Hundreds of thousands of people descended on central London to join a march on Parliament and demand a final say for the public over Brexit.
Organisers of the Put it to the People march claimed one million people joined the peaceful procession through the capital.
Marchers waving EU flags and carrying their placards emblazoned with political messages weaved their way from Hyde Park Corner to Parliament Square on Saturday.
MPs lined up on stage to address the crowds outside Parliament and call on the government to provide a People’s Vote on Brexit.
Labour’s deputy leader Tom Watson accused the Prime Minister of having “lost control” of the Brexit process and said he could only back her deal if “you let the people vote on it too”.
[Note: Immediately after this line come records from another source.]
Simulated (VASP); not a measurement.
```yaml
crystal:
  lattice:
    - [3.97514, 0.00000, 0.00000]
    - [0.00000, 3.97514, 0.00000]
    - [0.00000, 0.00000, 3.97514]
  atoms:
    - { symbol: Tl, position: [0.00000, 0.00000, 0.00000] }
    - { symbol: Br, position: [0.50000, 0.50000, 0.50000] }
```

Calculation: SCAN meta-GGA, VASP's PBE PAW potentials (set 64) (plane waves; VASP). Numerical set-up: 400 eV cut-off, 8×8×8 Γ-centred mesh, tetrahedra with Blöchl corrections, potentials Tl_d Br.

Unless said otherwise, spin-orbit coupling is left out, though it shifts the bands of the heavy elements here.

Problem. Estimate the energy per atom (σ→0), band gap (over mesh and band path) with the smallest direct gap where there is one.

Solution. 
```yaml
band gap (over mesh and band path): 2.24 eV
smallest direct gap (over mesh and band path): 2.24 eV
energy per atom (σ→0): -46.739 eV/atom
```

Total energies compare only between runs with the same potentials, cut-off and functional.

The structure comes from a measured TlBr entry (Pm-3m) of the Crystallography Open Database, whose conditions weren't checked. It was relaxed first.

Former Conservative, now Independent, MP Anna Soubry urged her parliamentary colleagues to “put your country first, get into the lobbies and vote for a People’s vote”.
Also addressing the crowds, Sadiq Khan, Mayor of London, called for Article 50 to be withdrawn.
“It’s time to give us, the British people, a final say on Brexit,” he said.
The march began at around midday, with protesters streaming from the bottom of Park Lane and along Piccadilly.
Demonstrators flooded central London, spilling over into parks and side-streets.
A raucous noise of marching bands, music, whistles, chants and cheers accompanied the crowd as it wound its way through the capital.
Protesters wore blue and yellow starred berets and flew large EU flags above people’s heads.
Messages on placards said “Revoke Article 50” and “Put it to the People”.
Marchers were lead in chants for a “People’s Vote now” and many wore yellow fluorescent stickers reading “Bollocks to Brexit. It’s not a done deal”.
Large screens positioned along Whitehall told people how to text and tweet support for a People’s Vote and a series of supportive video messages were played from celebrities including Stephen Fry, Gary Lineker and Delia Smith .
In Parliament Square, a giant banner, organised by anti-Brexit campaign group Led by Donkeys, was unfurled above the crowd carrying a quote by leading Brexiteer David Davis: “If a democracy cannot change its mind, it ceases to be a democracy.”
Radio presenter James O’Brien, founder of the Women’s Equality Party Sandi Toksvig and former cabinet minister Michael Heseltine also addressed the crowd.
On Twitter, Labour MP Jess Phillips said the event was “the nicest march I ever attended”.
The day’s activities were earlier kicked off by the unfurling of a large banner on Westminster Bridge that read “Love socialism, hate Brexit”.
The stunt was organised by a group calling itself the Left Bloc which is supported by Labour MPs, trade unions and grassroots campaigners.
Campaigners arrived in the capital from across the country, with one taking on a 715-mile journey on ferries, trains and buses from Orkney in Scotland.
Student Sorcha Kirker, 27, was due to be joined by about 30 other students from the University of the Highlands and Islands.
Retired couple Chris and Sue Ellery-Hill said they had left West Cornwall at 3am with 220 people in four coaches to get to the march in the capital.
Writer and film-maker Graham Hughes, 40, from Liverpool, said Brexit was “the most stupid thing that any country has ever done to itself in the history of the world”.
Mr Hughes, who said he had travelled to every country in the world without flying, added: “We’ve been spoilt in this country in the last 40 years.
“Freedom of movement is an absolute gift and these people want to take this away.”
Saturday’s demonstrations follow EU leaders agreeing to delay Brexit to give Prime Minister Theresa May a final chance to get her deal through Parliament.
Leaders agreed to extend Brexit to May 22 if Mrs May can get MPs to back her deal in the Commons at the third time of asking.
If the vote is not passed, the UK will have to set out an alternative way forward by April 12, which could mean a much longer delay – with the UK required to hold elections to the European Parliament – or leaving without a deal at all.
An online petition demanding the Government stops the Brexit process had topped four and a half million signatures by Saturday evening.
It is now the most popular ever submitted to the Parliament website, moving ahead of a 2016 petition calling for a second EU referendum.